Shuttle return delayed until 2005

Space shuttles will not fly again until next year, and when one does lift off on the first post-Columbia mission, another will be on standby for a potential rescue mission.

Space shuttles will not fly again until next year, and when one does lift off on the first post-Columbia mission, another will be on standby for a potential rescue mission.

Nasa’s senior spaceflight officials have decided to push back the next launch to March 2005 because of lingering work and engineering concerns, and picked Discovery to be first up. Atlantis will serve as a rescue craft, if needed.

The space agency had been aiming for a autumn 2004 launch.

“We said, Stop. Let’s go ahead and extend the schedule, and let’s figure out what the right way is to go about” meeting the recommendations of the Columbia accident investigators, Nasa Administrator Sean O’Keefe said.

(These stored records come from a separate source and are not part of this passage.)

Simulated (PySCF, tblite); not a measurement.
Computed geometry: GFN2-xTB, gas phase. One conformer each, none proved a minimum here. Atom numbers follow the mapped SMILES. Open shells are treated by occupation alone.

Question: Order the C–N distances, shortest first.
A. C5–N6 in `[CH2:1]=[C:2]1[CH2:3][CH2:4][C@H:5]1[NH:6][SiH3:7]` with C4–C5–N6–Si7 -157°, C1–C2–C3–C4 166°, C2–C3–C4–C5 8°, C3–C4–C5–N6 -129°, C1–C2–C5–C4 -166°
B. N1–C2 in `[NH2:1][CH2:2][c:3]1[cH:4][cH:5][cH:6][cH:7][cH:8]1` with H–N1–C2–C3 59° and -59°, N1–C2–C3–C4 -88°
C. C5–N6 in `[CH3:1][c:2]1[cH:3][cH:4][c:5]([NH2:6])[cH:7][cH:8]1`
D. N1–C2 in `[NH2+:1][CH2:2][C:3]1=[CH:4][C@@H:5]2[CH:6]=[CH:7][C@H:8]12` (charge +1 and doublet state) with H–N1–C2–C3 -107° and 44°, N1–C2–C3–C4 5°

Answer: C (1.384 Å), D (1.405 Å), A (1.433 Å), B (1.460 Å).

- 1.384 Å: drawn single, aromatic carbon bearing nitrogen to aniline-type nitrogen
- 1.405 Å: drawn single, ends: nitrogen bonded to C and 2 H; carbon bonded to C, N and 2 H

“We’re not going to be driven by the calendar. This is going to be a milestone-driven event.”

The space agency is struggling to come up with shuttle wing repair kits and inspection booms for astronauts in orbit. Engineers also are still trying to figure out how to keep the fuel-tank foam insulation from breaking off, as a section did during Columbia’s doomed flight, and dealing with corrosion in the rudder speed brakes.

Through extensive testing since the Columbia disaster one year ago, Nasa has discovered that liquefied air or nitrogen probably seeped into a crack or void in the foam and, upon expanding, blew off a big chunk of the insulation, spaceflight chief Bill Readdy said yesterday.

Because of the Columbia tragedy, Nasa decided last month that all shuttles from now on will be devoted to completing the international space station.

That way, the astronauts can inspect and repair their ships at the orbiting outpost and await rescue there if any damage is too grave.

The rescue shuttle will not necessarily be on the launch pad but will be ready to fly to the space station within 45 to 90 days, said shuttle programme manager Bill Parsons. That is how long seven additional astronauts could remain aboard the space station before food, oxygen and other supplies ran out.

Mr Readdy said Nasa could probably put a rescue mission together in as little as 35 days, if necessary.

The shuttle fleet has been grounded and space station construction on hold since Columbia shattered over Texas on February 1, 2003, killing all seven astronauts aboard.